In the lead-up to its first national campaign this fall, Maxime Bernier’s People’s Party had the opportunity to test the waters in four byelections.
The sample was not scientific by any measure, but the ridings in play featured a wide range of political dynamics. To wit, over the first half of 2019, the Liberals, the New Democrats, the Conservatives and the Greens each secured one byelection win.
The PPC ran a distant fourth in Burnaby South, finished in fifth place in York Simcoe and Nanaimo-Ladysmith and sixth in Outremont.
In national voting intentions these days, support for the party hovers around the 3 per cent mark and polls suggest Bernier has a fight on his hands to remain the MP for Beauce beyond the October election.
To qualify for a debate spot, the rules the debate commission is tasked with applying state that a party must meet two of three criteria: run candidates in at least 90 per cent of the country’s ridings, have at least one MP elected under its banner and/or have a legitimate chance of electing candidates in the election. (A variation on the criteria pertaining to the party’s score in the previous election does not apply to the PPC.)
The Liberals, the Conservatives, the New Democrats, the Greens and the Bloc Québécois all made the grade.
Based on its unconvincing polling track record, the PPC did not. Until further notice, Bernier is to be excluded from this fall’s two official election debates.
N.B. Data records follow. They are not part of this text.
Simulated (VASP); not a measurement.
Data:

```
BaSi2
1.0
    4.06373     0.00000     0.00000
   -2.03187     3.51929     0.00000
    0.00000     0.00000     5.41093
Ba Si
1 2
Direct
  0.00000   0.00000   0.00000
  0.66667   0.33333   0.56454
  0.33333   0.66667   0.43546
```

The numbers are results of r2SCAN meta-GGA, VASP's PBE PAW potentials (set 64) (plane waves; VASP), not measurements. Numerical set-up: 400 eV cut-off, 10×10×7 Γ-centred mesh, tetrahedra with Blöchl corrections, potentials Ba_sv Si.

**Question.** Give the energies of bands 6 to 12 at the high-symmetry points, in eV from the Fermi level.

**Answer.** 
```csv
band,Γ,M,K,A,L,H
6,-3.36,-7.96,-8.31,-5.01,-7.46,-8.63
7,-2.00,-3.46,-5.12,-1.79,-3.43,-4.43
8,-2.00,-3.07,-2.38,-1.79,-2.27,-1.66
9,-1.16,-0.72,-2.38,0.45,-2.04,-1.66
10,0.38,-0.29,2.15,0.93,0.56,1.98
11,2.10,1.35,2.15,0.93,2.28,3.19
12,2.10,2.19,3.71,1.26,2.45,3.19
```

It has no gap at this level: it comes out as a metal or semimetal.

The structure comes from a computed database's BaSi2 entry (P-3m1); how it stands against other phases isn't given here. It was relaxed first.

That could still change should the commission – having polled in a handful of ridings selected by the PPC – find evidence that its current data does not do justice to the party’s electoral prospects.
That may be a long shot.
But be that as it may, the NDP has appealed to the commission to also bar Bernier on the basis of his policies.
The New Democrats argue the PPC should not be given a platform to spread what they describe as “hateful and intolerant” ideas.
Bernier’s views are certainly at odds with some of the core values shared by his rivals: The PPC leader believes a so-called cult of diversity is putting Canada’s identity and social cohesion at risk. A PPC government would curtail immigration and eliminate the federal multiculturalism policy.
On Bernier’s watch, Canada would steer clear of UN-led initiatives on matters such as refugee-related policy and also cut international aid.
As prime minister, the Beauce MP would be comfortable with reopening the abortion debate. Le Devoir revealed on Friday that more than 30 of his candidates are prepared to take him at his word. If elected, they would promote legislation to restrict access to abortion.
Bernier is skeptical about the need to address climate change. He describes the mounting concerns over the issue as hysteria.
While this is only a sample, the sum of its positions finds the People’s Party well outside the Canadian political mainstream. But does that mean its leader has no place in an election debate?
It was not so long ago – only a few decades – that the Reform party came to pre-eminence, notably by advocating for the end of Canada’s official bilingualism policy and by opposing any recognition of Quebec’s distinct character. Preston Manning’s party was also resolutely anti-abortion.
In the same era, the Bloc Québécois rose from the scorched earth of the constitutional wars to promote secession on the federal scene.
The BQ’s sovereigntist agenda was offensive to many voters, especially outside Quebec. And in its early days, the Reform party was described by some of its opponents as a plague on Canada’s unity.
Yet the leaders of both parties were invited to make their cases in election debates, affording voters an opportunity to make up their own minds and their rivals a chance to rebut their arguments.
On its way to becoming today’s Conservative party, the CPC dropped many of Reform’s more contentious policies – including the call to do away with official bilingualism. Despite the best efforts of the BQ, support for sovereignty is flagging.
The positions Bernier is embracing will not go away just because he is kept off the leaders’ debate podium. The PPC has espoused a form of populism that has already spread widely in the U.S. and in western Europe. Is sweeping it under the rug really the best response or does that instead reinforce the message that Canada’s political elites are not interested in levelling with voters?
Are the societal consensuses the other parties base so many of their policies on so fragile that they could not sustain being challenged in election debates?
The NDP is a federal party that – notwithstanding its less-than-stellar electoral record – made itself indispensable in the eyes of many voters because of its political courage in advancing or defending policies that were not always or not yet the flavour of the day. It is hard to reconcile that proud history with its call to issue 2019 debate invitations to parties on the basis of the social acceptability of their leader’s policies.
Chantal Hébert is a national affairs writer.